FX traders dump short-dated options on Brexit mire

Attention turns to long-dated positions after failed no-confidence vote

Brexit drop
Infopro montage

Foreign exchange options traders have jettisoned short-dated sterling-US dollar positions following the failed no-confidence vote against UK prime minister Theresa May yesterday, as attention shifts to longer-dated expiries in the New Year. While traders say liquidity concerns have eased, the constantly changing situation has scared some hedge funds off the trade altogether.

“We're really in uncharted territory here on so many levels. I think [moving forward] it’s going to be very choppy, but it feels like the pressure has eased a bit in the short term,” says one interdealer broker.

By early afternoon on Thursday (December 13), implied volatilities on two-week and three-week sterling-US dollar options had shed roughly 3 and 2.5 volatility points from their overnight highs. While traders are now generally targeting dates in January and February, options expiring in those months were also down roughly 2 and 1.6 points, respectively.

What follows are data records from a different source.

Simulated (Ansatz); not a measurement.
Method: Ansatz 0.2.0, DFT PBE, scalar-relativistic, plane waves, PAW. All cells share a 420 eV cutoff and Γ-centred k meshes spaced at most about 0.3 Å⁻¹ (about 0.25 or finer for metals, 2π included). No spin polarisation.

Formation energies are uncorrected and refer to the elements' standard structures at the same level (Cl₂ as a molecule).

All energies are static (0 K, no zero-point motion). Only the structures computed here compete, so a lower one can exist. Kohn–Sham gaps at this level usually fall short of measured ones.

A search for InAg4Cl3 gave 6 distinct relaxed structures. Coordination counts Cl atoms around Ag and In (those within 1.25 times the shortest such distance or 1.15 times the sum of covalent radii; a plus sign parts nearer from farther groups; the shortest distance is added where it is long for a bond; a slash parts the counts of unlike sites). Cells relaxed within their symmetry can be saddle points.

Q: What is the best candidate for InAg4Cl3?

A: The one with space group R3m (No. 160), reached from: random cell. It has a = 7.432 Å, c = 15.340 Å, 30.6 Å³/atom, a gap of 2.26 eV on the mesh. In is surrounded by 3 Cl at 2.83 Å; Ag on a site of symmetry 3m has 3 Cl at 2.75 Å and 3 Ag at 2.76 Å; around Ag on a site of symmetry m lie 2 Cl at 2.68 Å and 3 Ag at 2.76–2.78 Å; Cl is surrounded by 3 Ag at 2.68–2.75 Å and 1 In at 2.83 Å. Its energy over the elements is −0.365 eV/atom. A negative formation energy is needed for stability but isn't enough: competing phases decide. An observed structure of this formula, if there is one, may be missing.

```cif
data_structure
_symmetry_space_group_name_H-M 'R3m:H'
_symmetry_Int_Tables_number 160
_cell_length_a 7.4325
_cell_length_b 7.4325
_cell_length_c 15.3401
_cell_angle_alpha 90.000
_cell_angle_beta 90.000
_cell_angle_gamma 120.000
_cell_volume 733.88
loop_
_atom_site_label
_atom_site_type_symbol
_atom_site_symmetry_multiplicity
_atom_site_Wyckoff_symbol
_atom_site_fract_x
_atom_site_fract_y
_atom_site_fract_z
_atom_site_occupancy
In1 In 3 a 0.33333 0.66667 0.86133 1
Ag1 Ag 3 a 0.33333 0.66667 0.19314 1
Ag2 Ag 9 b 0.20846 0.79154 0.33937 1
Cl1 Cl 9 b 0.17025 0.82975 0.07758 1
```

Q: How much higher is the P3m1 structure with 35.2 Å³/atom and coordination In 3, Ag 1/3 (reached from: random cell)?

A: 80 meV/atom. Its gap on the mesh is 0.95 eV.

Andrew Soper, Crédit Agricole CIB’s global head of foreign exchange options trading, says short-dated volatility was priced high, but there wasn’t enough volatility in spot to sustain it, and the downward adjustment took the longer expiries with it.

“We’ve seen how very quickly the market can adjust when immediate concerns around Brexit calm,” says Soper.

“Basically, the market has decided we see nothing of note until the New Year, so the premium embedded in the curve is too high,” he adds.

One-week option volatility though remained above longer-dated expiries, despite dropping 3.8 points, given the possibility for new developments during the European Council meeting scheduled for today (December 13).

As vols come off across the board, risk reversals – the difference in implied volatility between a 25 delta call and 25 delta put – for options beyond one week have remained at negative levels close to those at the start of the week. This implies that the price of downside protection on the sterling-US dollar rate remains higher than upside positions.

The ongoing uncertainty has continued to keep international investors out of the market, and some hedge funds have even lost interest given the unpredictability, says Julian Weiss, a foreign exchange options trader at Nomura in London.

Aside from some far out-of-the-money options written this month – including a $15 million below-parity put set to expire in early March, and a $147 million, two-year call for $1.71 – positioning remains relatively muted with strikes clustered between $1.25 and $1.38, according to swap data repository information.

A choppy ride

For weeks now, forex options traders have had to contend with a moving target of Brexit-related dates and political risks. The drama accelerated this week, leading to whipsawing implied option volatilities and what the interdealer broker earlier in the week called a “pretty chaotic” environment.

On Monday, when the UK prime minister cancelled the scheduled parliamentary vote on the withdrawal agreement, implied volatilities on one-week options fell, while those on longer-dated options rose. The moves, traders say, reflected the assumption that the following weeks would be relatively calm and that the important dates would now be on a vote in the New Year. 

But when reports that Conservative members of parliament were closing in on the number of letters needed to trigger a vote of no confidence in the PM, volatilities quickly repriced higher late Tuesday – only to fall Wednesday afternoon as reports suggested May would have the votes she needed to win.

After a third of Conservative MPs expressed their lack of confidence in the prime minister on Wednesday night, implied volatilities on one- and three-week sterling-US dollar options rose, while vols for options dated for the near-Christmas expiry fell.

Then when traders came in Thursday morning “everyone sitting on vol longs just hit the sell button”, says a forex trader at one dealer, on the assumption that sterling moves would stay muted until January.

“The clear theme in the vol market that we have observed now for over a week is that all the larger banks have asked to sell one-month dates or options expiring just in the beginning of Jan, and against that buying end of January or early February – two months and out,” the trader said.

Holiday illiquidity

The developments come as the market nears a traditionally less liquid holiday season. But falling vols suggest traders are less concerned with political events towards the end of the year when liquidity typically thins. Trading volumes in sterling-US dollar options were higher this week, with volumes through Wednesday nearly double those from the same period last week, according to data from the Depository Trust and Clearing Corporation.

Still, bid-offer spreads remain elevated at roughly twice the 2018 averages for overnight to one-year tenors.

The mixed picture of liquidity measures contrasts the situation last week, where at least one market-maker and broker said illiquidity – combined with the normally quiet holiday season – could lead to oversized market moves.

The liquidity situation reversed earlier in the week, says the broker, as more people were willing to buy and sell.

Simon Manwaring, head of currencies trading at NatWest Markets, says liquidity concerns may be unwarranted for now since “liquidity is actually functioning quite well” given the uncertainty and time of year.